John Defterios has worked as a journalist within the energy sector for decades. He’s watched the global energy market navigate a host of challenges and transitions over the years, covering many of them in detail. He lent his expertise to this episode of the Siemens Energy Podcast to explain the current obstacles facing the energy sector as it deals with an international effort to address climate change.
Economic and Social Challenges
New developments in climate science and energy innovation have come together over the last several years to force the hand of major energy producers. With the knowledge that climate change is preventable through a shift in energy sourcing, it would seem that the world is moving towards dependence primarily on renewable energy sources. How and when that shift occurs, however, is dependent upon the energy sector’s ability to navigate several complex obstacles.
Chief among them, of course, is the economic hurdle. This poses a problem on two fronts: the current economic dependence on oil production, and the infrastructure investment needed to transition to renewable sources.
In many countries where oil and gas is a primary export, there’s an incentive to slow down renewables production to maximize economic benefit for the longest possible time. In the Middle East, for example, despite the increased affordability of solar and wind energy, the transition is still projected to move slower than in other parts of the world. While much of the US and Europe are aiming for a transition to greater dependence on renewable energy by 2050, Saudi Arabia anticipates a dependence on oil and gas until at least 2070.
In a similar fashion, countries with untapped potential in oil and gas face economic failure and social unrest as a result of the renewable energy transition. In South America and Africa, huge deposits of natural gas could have transformed the economies of many poorer countries. As the world shifts away from fossil fuels, however, these deposits could become stranded assets with no economic value. While on the one hand, it would be in their best interest to transition quickly to renewable energy, it is much more appealing to keep the energy industry focused on the already available fossil fuels in the short term.

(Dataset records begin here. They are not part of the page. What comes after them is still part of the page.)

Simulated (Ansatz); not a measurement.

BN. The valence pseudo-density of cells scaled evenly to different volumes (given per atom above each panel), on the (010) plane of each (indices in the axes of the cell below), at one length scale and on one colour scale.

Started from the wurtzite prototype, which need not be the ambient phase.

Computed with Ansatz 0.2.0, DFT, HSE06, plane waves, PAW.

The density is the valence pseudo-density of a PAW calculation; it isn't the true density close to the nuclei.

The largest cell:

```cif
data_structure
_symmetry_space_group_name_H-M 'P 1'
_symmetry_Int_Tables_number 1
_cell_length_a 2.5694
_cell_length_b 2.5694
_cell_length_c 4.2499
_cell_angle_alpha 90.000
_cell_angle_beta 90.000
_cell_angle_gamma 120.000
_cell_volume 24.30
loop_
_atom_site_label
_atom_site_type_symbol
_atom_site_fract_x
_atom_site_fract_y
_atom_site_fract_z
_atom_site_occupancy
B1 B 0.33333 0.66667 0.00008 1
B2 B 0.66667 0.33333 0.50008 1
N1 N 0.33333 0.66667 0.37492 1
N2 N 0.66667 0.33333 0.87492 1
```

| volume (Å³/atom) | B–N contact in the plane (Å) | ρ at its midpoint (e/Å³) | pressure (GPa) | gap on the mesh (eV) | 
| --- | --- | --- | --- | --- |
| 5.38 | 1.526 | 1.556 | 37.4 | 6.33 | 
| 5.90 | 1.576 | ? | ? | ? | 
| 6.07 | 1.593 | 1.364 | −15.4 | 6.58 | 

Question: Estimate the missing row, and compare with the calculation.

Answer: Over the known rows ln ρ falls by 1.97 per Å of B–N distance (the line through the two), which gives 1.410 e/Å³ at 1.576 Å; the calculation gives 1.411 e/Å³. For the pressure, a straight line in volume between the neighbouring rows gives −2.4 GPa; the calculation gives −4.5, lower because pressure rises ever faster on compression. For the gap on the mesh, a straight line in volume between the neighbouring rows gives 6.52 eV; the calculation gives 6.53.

The incentives to take advantage of oil and gas are even greater when the cost of the renewable transition becomes clear. In 2021, the International Energy Agency estimated that the cost to hit the 1.5-degree climate change target by 2050 would be $130 trillion. An eye-watering number on its own, it can feel like an utterly unattainable goal for poorer nations with already limited infrastructure and economic capability. Coupled with the seeming wealth available in the form of untapped oil fields, this economic blow could hold the potential for massive social unrest in countries sitting on these fossil-fuel deposits, thus further incentivizing a slow walk towards a renewable energy economy.
A Divided Focus
With the potential for such a massive social and economic impact, it’s no wonder that addressing the ongoing developments within this sector is so difficult. The two major figures effecting these changes (oil and gas versus renewable energy) struggle to even have a seat at the table together to invent solutions.
One significant hurdle in reaching compromise is the generation gap in perception of energy production and the lack of education to bridge that divide. Younger millennials and Gen Z feel a greater sense of urgency regarding the energy transition. For them, the concern is largely environmental. As a group looking towards the long-term future of the world they will have to grow up and live in, the social and environmental responsibility of renewable energy is the most meaningful pursuit of the energy sector. For older generations who find themselves as the leaders of many of these global energy institutions, the immediate financial impact of transitioning to renewable energy is far more apparent and thus more compelling.
In this sense, the divide is largely ideological and so is a steep challenge to overcome. This is best illustrated in John Defterios’ interaction with Greta Thunberg at the World Economic Forum. When the top renewable energy advocates were meeting in the city which held the headquarters of the top oil and gas producers, it would seem prudent for the two sides to meet and discuss future solutions. When John asked if this opportunity was being taken advantage of, both camps balked at the idea.
Clearly, current changes within the energy sector are not occurring seamlessly.
"The human species doesn't plan well for the medium and long term."John Defterios
Despite the seemingly insurmountable obstacles, John sees a pathway towards making these energy industry developments more palatable.
The first step in smoothing the transition is to provide more education regarding the economics surrounding the energy sector. If it were simply a matter of environmental responsibility, fossil fuels might have been abandoned long ago. As it stands, moving from one energy source to the other requires a massive capital investment, a significant time commitment, and a willingness to abandon short-term economic gains. With greater knowledge of these pragmatic obstacles, millennial and Gen Z advocates for green energy, especially those within government and industry, might be more willing to compromise on issues like transitional timelines.
Another area of potential improvement is the trust in energy innovation. What causes much of the hesitation toward renewable energy is the economic investment needed. John sees little trust, however, in the potential gains from that investment. He gives the example of the iPhone. The invention of the smartphone and implementation of the iPhone required a significant capital and time investment at a time when flip phones were ubiquitous and easy sales. The smartphone innovation changed the industry forever and it is now one of the best-selling consumer electronic devices available.
Similarly, energy innovation has the ability to offset the cost of transitioning to green energy. Greater capital investment has the potential to encourage innovation, which itself could create returns on the investment. In other words, renewable energy infrastructure doesn’t have to be a sunk cost but an investment that generates more profit over time.
These two possible paths hold the potential to bring fossil-fuel and renewable industries closer together. Close enough, perhaps, to bridge the gap that is currently stalling meaningful discussions. If the two camps can begin dialoguing, solutions to the current challenges facing the energy sector will be far more attainable. This, then, is perhaps the most needed development within the energy sector: not the transition to renewable energy alone, but the ability of the old guard and the new generation to mutually answer the challenges they both face.